Skip to contents

Equality-constrained optimization

sumt.Rd

Sequentially Unconstrained Maximization Technique (SUMT) based optimization for linear equality constraints.

This implementation is primarily intended to be called from other maximization routines, such as maxNR.

Usage

sumt(fn, grad=NULL, hess=NULL,
start,
maxRoutine, constraints,
SUMTTol = sqrt(.Machine$double.eps),
SUMTPenaltyTol = sqrt(.Machine$double.eps),
SUMTQ = 10,
SUMTRho0 = NULL,
printLevel=print.level, print.level = 0, SUMTMaxIter = 100, ...)

Arguments

fn

function of a (single) vector parameter. The function may have more arguments (passed by ...), but those are not treated as the parameter.

grad

gradient function of fn. NULL if missing

hess

function, Hessian of the fn. NULL if missing

start

numeric, initial value of the parameter

maxRoutine

maximization algorithm, such as maxNR

constraints

list, information for constrained maximization. Currently two components are supported: eqA and eqB for linear equality constraints: \(A \beta + B = 0\). The user must ensure that the matrices A and B are conformable.

SUMTTol

stopping condition. If the estimates at successive outer iterations are close enough, i.e. maximum of the absolute value over the component difference is smaller than SUMTTol, the algorithm stops.

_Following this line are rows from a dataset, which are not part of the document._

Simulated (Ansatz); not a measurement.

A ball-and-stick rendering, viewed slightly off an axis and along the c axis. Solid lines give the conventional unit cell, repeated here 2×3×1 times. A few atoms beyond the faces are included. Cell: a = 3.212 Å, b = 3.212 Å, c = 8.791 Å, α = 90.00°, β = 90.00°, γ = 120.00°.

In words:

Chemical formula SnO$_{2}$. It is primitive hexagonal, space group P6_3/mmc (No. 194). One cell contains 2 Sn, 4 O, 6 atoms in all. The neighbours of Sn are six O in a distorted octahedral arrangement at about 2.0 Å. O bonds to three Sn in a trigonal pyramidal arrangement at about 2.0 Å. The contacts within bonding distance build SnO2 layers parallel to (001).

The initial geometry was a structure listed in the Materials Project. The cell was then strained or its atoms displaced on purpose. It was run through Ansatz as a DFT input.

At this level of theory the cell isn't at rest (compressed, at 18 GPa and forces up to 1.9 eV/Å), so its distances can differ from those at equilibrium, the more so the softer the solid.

Note this does not necessarily mean that the constraints are satisfied. If the penalty function is too “weak”, SUMT may repeatedly find the same optimum. In that case a warning is issued. The user may set SUMTTol to a lower value, e.g. to zero.

SUMTPenaltyTol

stopping condition. If the barrier value (also called penalty) \((A \beta + B)'(A \beta + B)\) is less than SUMTTol, the algorithm stops

SUMTQ

a double greater than one, controlling the growth of the rho as described in Details. Defaults to 10.

SUMTRho0

Initial value for rho. If not specified, a (possibly) suitable value is selected. See Details.

One should consider supplying SUMTRho0 in case where the unconstrained problem does not have a maximum, or the maximum is too far from the constrained value. Otherwise the authomatically selected value may not lead to convergence.

printLevel

Integer, debugging information. Larger number prints more details.

print.level

same as ‘printLevel’, for backward compatibility

SUMTMaxIter

Maximum SUMT iterations

...

Other arguments to maxRoutine and fn.

Details

The Sequential Unconstrained Minimization Technique is a heuristic for constrained optimization. To minimize a function \(f\) subject to constraints, it uses a non-negative penalty function \(P\), such that \(P(x)\) is zero iff \(x\) satisfies the constraints. One iteratively minimizes \(f(x) + \varrho_k P(x)\), where the \(\varrho\) values are increased according to the rule \(\varrho_{k+1} = q \varrho_k\) for some constant \(q > 1\), until convergence is achieved in the sense that the barrier value \(P(x)'P(x)\) is close to zero. Note that there is no guarantee that the global constrained optimum is found. Standard practice recommends to use the best solution found in “sufficiently many” replications.

Any of the maximization algorithms in the maxLik, such as maxNR, can be used for the unconstrained step.

Analytic gradient and hessian are used if provided.

Value

Object of class 'maxim'. In addition, a component

constraints

A list, describing the constrained optimization. Includes the following components:

type

type of constrained optimization

barrier.value

value of the penalty function at maximum

code

code for the stopping condition

message

a short message, describing the stopping condition

outer.iterations

number of iterations in the SUMT step

Note

In case of equality constraints, it may be more efficient to enclose the function in a wrapper function. The wrapper calculates full set of parameters based on a smaller set of parameters, and the constraints.

Author

Ott Toomet, Arne Henningsen

See also

sumt in package clue.

Examples

## We maximize exp(-x^2 - y^2) where x+y = 1
hatf <- function(theta) {
   x <- theta[1]
   y <- theta[2]
   exp(-(x^2 + y^2))
   ## Note: you may prefer exp(- theta %*% theta) instead
}
## use constraints: x + y = 1
A <- matrix(c(1, 1), 1, 2)
B <- -1
res <- sumt(hatf, start=c(0,0), maxRoutine=maxNR,
            constraints=list(eqA=A, eqB=B))
print(summary(res))
#> --------------------------------------------
#> Newton-Raphson maximisation 
#> Number of iterations: 1 
#> Return code: 1 
#> gradient close to zero (gradtol) 
#> Function value: 0.6065399 
#> Estimates:
#>       estimate   gradient
#> [1,] 0.4999848 -0.6065307
#> [2,] 0.4999848 -0.6065307
#> 
#> Constrained optimization based on SUMT 
#> Return code: 1 
#> penalty close to zero 
#> 5  outer iterations, barrier value 9.196992e-10 
#> --------------------------------------------